The Terrifying Good News of Easter

by Lowell Chilton


A Homily for Easter Sunday for the people of Christ Our Savior Lutheran Church - Anchorage, AK
The primary text is Mark 16:1-8.
The video of the worship service is available on the COSLC Facebook page.
The sermon starts at about minute 25. 


Alleluia! Christ is risen!
Christ is risen indeed! Alleluia! Alleluia! Alleluia!

We hear the alleluias ringing in our ears, the glorious strands of Christ is Alive! pulling us alive too. We look to the cross, which on Friday was bare and draped in a shroud, now blooming with flowers. We marvel at the stone that has been rolled away, and wonder what newness Jesus will bring today.

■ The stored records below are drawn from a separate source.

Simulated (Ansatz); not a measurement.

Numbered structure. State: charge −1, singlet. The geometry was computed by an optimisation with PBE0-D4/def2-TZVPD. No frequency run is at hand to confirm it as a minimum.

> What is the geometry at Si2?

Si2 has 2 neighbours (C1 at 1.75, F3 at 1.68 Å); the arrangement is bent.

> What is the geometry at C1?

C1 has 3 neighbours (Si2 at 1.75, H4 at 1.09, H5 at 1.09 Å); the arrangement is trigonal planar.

We expect this newness, this new life with God to be shiny and happy, we forget that new life emerging is messy and dirty and scary. New life emerging is messy and dirty and scary:         giving birth literally tears women’s bodies apart, in a violent, painful, and sometimes deadly event. Living in Anchorage, it is impossible to escape the messiness of spring here, the mud that cakes the places we park, the dog poop that emerges from the melting snow, the leaky basements and roofs.

Despite this knowledge, despite living in the messiness, we see brokenness and pain and terror in the world, we feel the pain of ruptured promises, strained relationships, shattered dreams, and too often we expect that God will fix it the way we want it fixed; that God will remake the world the way we want it to be.

We forget that just the day before yesterday we watched God die on a cross for us.
We forget that all beginnings come after an ending.
We forget that new life comes after death.
We forget that Easter is terrifying.

The new life of Christ comes only after death, a death into which all the Earth is joined through the cross. A death which is terrifying for we do not know what will emerge in it's place.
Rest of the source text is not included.